Concurring opinion by:
PAUL W. GREEN, Justice.I concur in the outcome, but only very reluctantly. My concern is that relators actually have no adequate remedy by appeal.
In this mandamus action, the majority likens a forum non conveniens denial to a venue ruling. And the supreme court has repeatedly told us that the denial of motion to transfer venue is merely an incidental trial ruling which, if erroneous, is correctable on appeal. But see In re Masonite Corp., 997 S.W.2d 194 (Tex.1999). But when it is asserted that the proper forum is a foreign country, a trial court’s erroneous denial of a motion to dismiss has much broader implications than a venue ruling. Appeal cannot be an adequate remedy when the case should not have to be tried at all.
When it is clear this country has no legitimate connection to events occurring in a foreign country, our courts should decline to accept jurisdiction of cases that arise out of those events.1 There are virtually no facts in this case that favor invoking the jurisdiction of the federal or state courts in this country. A Mexican commercial airliner, whose pilot and passengers were all Mexican citizens, crashed in Mexico while on a flight between two Mexican cities. All the plaintiffs are Mexican *385citizens and all the physical evidence and witnesses are located in Mexico. Relators are involved only to the extent that one is the owner and lessor of the aircraft and the other brokered the lease of the aircraft to the Mexican operator. Neither relator has its principal place of business in Texas.

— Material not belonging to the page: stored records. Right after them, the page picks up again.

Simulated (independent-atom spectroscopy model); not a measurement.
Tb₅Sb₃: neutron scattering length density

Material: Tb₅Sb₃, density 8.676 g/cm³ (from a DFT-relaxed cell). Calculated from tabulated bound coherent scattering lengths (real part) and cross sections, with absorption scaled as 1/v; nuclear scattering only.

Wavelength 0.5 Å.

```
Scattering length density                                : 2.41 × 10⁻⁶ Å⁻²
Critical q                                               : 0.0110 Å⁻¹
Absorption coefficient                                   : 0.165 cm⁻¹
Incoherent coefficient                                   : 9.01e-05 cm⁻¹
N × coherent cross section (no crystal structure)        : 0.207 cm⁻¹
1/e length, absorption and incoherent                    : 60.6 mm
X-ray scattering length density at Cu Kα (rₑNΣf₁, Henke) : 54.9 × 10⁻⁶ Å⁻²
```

In light of the above, relators make a good case that it was an abuse of discretion for the trial court to refuse to grant the motion to dismiss. It is fundamentally unfair to require these relators to defend themselves in a trial, even if successful. To have to wait for an appellate remedy simply compounds the unfairness. It is also unfair to the State and those litigants who rightfully seek relief in the Maverick County courts that scarce court resources will be needlessly preempted, and to those hard working citizen-jurors of Maverick County who will be required to sit through a lengthy and complex case that has no relationship at all to their community or their country.
Without relief, relators will also be subject to extraordinary difficulty and undue expense associated with trying to prepare a ease for trial in this country in connection with events that occurred in another country. While it is conceded that some cases may go to trial under these circumstances, I daresay those cases do not involve matters and issues as remote to the forum as exist in this case.
Nonetheless, the legislature has not provided an interlocutory appeal for the denial of a forum non conveniens motion to dismiss; mandamus is the only possible avenue of interlocutory relief. And because the supreme court has indicated that in mandamus actions forum non conveniens cases should be treated like venue cases, the majority denies relief on the basis that there is an adequate remedy by appeal.
I concur in the majority’s ruling only because I feel constrained by what appears to be the supreme court’s intent on the issue. If relief is to be afforded to these relators or future litigants facing similar facts, the supreme court or the legislature will have to provide the mechanism.
. As Justice Hecht has noted: "The rule of forum non conveniens, properly used, does not prohibit a court from entertaining a case it ought to hear. Rather, it protects courts from being compelled to hear cases when doing so would be fundamentally unfair to the defendants or the public or both.” In re Smith Barney, Inc., 975 S.W.2d 593, 598 (Tex.1998)(quoting from his dissent in Dow Chemical Co. v. Castro Alfaro, 786 S.W.2d 674, 707 (Tex.1990)).